Dynamic analysis (including fuzz testing, for instance using SEI's Basic Fuzzing Framework fuzzing tool) can be automated, and can detect and verify some code flaws. Unit testing and regression testing can also be automated, and provide useful checks to a codebase.

For some code flaws, automated detection methods are too costly (take too much time, too much memory, or too much disk space) to be practical. Makers of automated detection tools (both proprietary code analysis tools and cost-free, open-source code analysis tools) must balance including the ability to check for a particular code flaw with the average user's cost, user's interest in finding that code flaw, and the false-positive rate of that particular code-flaw checker. Checkers that have high false-positive rates tend to displease tool users. For detailed discussion of the issues discussed in this paragraph, see the article A Few Billion Lines of Code Later: Using Static Analysis to Find Bugs in the Real World.
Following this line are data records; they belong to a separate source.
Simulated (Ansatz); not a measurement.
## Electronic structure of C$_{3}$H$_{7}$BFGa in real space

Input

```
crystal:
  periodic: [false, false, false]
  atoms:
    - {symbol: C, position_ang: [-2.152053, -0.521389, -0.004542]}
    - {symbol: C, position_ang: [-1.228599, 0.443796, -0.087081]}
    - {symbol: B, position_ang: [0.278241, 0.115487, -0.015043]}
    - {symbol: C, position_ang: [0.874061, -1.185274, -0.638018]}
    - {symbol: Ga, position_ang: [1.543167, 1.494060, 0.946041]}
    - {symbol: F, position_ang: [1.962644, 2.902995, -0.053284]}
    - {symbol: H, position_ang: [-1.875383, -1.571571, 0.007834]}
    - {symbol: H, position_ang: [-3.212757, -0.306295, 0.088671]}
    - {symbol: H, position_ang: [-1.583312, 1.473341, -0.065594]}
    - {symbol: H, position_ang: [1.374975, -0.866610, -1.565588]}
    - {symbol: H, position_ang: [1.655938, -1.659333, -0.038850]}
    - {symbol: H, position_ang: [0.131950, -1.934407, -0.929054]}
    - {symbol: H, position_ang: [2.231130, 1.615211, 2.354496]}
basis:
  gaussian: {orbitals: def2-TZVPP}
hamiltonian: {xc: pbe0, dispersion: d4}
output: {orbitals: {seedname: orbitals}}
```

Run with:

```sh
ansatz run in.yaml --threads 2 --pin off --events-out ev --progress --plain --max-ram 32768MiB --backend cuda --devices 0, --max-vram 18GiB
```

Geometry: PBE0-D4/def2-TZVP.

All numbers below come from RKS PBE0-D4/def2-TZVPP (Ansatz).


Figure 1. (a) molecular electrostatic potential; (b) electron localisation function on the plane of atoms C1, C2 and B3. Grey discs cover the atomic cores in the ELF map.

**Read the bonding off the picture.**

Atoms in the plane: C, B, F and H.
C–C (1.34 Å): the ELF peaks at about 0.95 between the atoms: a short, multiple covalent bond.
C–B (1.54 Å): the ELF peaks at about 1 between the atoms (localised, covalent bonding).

Widely-used automated code flaw detection tools often find somewhat-overlapping but quite different sets of code flaws, even just looking at automated static analysis tools (e.g., see SEI technical note, Improving the Automated Detection and Analysis of Secure Coding Violations).  Some code analysis frameworks use multiple analysis tools to analyze code for a wider variety of code flaws, however the number of code warnings (many of which are false positives) that must be manually inspected increases accordingly (for more information on this topic, see SEI blogpost Prioritizing Alerts from Static Analysis to Find and Fix Code Flaws).

Human code review is manual (not automated, although automation can help document findings and schedule reviews), but can detect some errors that widely-used automated static and dynamic analysis tools do not check for.

Software architecture also impacts a codebase's security, and some analyses of software architecture can be automated.